Court Says No to Uber Class Action Settlement: What does that mean for worker classification?

By: Diane Ring

A major question in the sharing economy is the status of workers – are they employees or independent contractors? Of course, no single answer would apply across the entire sector but the debate has been most prominent in ridesharing. At the center of this debate are two litigations against Uber in California and Massachusetts (in January 2015 the Massachusetts case was transferred to the Northern District of California). The suits, brought on behalf of Uber drivers in the two states, “alleged [among other claims] that Uber misclassified its drivers as independent contractors rather than employees.” Reclassification as an employee would entitle drivers to various protections and potential compensation under state labor law. Three years into the litigation, the plaintiffs agreed on a settlement with Uber, which would provide for monetary relief of $84 million (plus an additional $16 million contingent on an initial public offering). The bulk of this payment would be split into two funds, with approximately $5-6 million for Massachusetts drivers, and approximately $56-66.9 million for California drivers.  Payouts to drivers would be based on miles driven under a formula. 

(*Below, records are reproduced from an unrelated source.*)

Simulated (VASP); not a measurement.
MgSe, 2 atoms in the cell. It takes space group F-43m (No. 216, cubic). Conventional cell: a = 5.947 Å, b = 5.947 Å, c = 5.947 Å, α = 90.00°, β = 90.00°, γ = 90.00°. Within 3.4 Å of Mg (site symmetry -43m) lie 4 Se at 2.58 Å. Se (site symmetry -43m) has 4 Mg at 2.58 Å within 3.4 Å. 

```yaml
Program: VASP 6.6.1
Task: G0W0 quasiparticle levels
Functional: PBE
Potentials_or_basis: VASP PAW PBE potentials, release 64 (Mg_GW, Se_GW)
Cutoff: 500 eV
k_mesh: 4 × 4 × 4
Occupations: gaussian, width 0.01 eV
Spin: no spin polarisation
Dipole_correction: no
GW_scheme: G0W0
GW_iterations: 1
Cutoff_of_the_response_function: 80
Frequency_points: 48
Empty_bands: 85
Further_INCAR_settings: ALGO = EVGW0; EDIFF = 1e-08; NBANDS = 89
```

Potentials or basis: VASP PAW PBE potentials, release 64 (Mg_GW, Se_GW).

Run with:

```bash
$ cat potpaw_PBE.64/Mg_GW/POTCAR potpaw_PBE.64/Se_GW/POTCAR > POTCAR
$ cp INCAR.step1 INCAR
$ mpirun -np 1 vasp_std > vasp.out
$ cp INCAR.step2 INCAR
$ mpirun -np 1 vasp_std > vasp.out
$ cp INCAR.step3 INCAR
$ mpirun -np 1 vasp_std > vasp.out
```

Additionally, the settlement would provide nonmonetary relief in the form of various Uber commitments to drivers and restructuring of certain Uber practices. For their part, the plaintiffs would agree to release “all claims based on or reasonably related to the employment misclassification claim.” Thus, the parties were agreeing to let stand the current Uber practice of classifying drivers as independent contractors. Although such a settlement would not eliminate the debate over Uber driver status in all arenas—certainly the federal tax classification issue would remain open for the IRS to consider—it would nonetheless have marked a potentially important shift in the debate. However, on August 18, 2016, the U.S. District Court for the Northern District of California rejected the settlement. Why did the court say no, and what might this mean for Uber driver classification?

In a 35 page opinion, Judge Chen outlined the grounds on which the court denied the plaintiffs’ motion for preliminary approval of the settlement. In particular, Judge Chen commented on the broad scope of drivers who would be bound by the settlement, the claims on which they would be bound, and the significant dollar value such potential plaintiffs would forgo. Specifically, the settlement would cover “the claims of both the certified class members and drivers who fall outside the class definition and thus have not been certified” including “all Massachusetts drivers and California drivers who drove for a third party transportation company or drove under a corporate name.”

Under the proposed settlement “all claims related to misclassification, including many which had not been brought in [the] case,” would be released by these drivers. The sacrifice of these claims was possibly significant even though the legal question of driver status was uncertain. The court observed that “[t]he fundamental question of whether Uber drivers are employees or independent contractors is not a simple one” and bolstered this statement by outlining the arguments supporting each side. However, the court ultimately objected to the fact that, pursuant to the settlement, the plaintiffs sought to “formally add the PAGA [Private Attorney General] claim to the suit and settle it for $1 million, despite having previously argued that the . . . claim could result in penalties over $1 billion.” The PAGA claim would allow drivers as private plaintiffs to recover civil penalties from labor code violations and share the recovery with the government. Although the opinion details other concerns with the settlement (including Uber’s driver deactivation policy, tipping policy, and new December 2015 arbitration agreement), the worker classification issue played a central role. So where does the case (and the classification question) go from here?

In mid-October, the parties will return to court for a status conference to determine how to proceed with the case (which has a pending motion, and an appeal pending in the Ninth Circuit regarding Uber’s arbitration clauses with drivers). One possibility is that the parties will renegotiate the settlement. But a revised agreement is unlikely to cede the big issue and treat drivers as employees, though it might provide a larger monetary payment. Alternatively, the parties could head to trial, especially if the Ninth Circuit upholds Uber’s arbitration clause and requires most drivers to arbitrate their claims. Either way, this Uber litigation will eventually make a mark on the Uber driver classification conflict. But, as many industry commentators have observed, Uber’s best strategy for ending driver litigation and the controversy over worker status may be its effort to eliminate drivers entirely with the introduction of the driverless Uber car.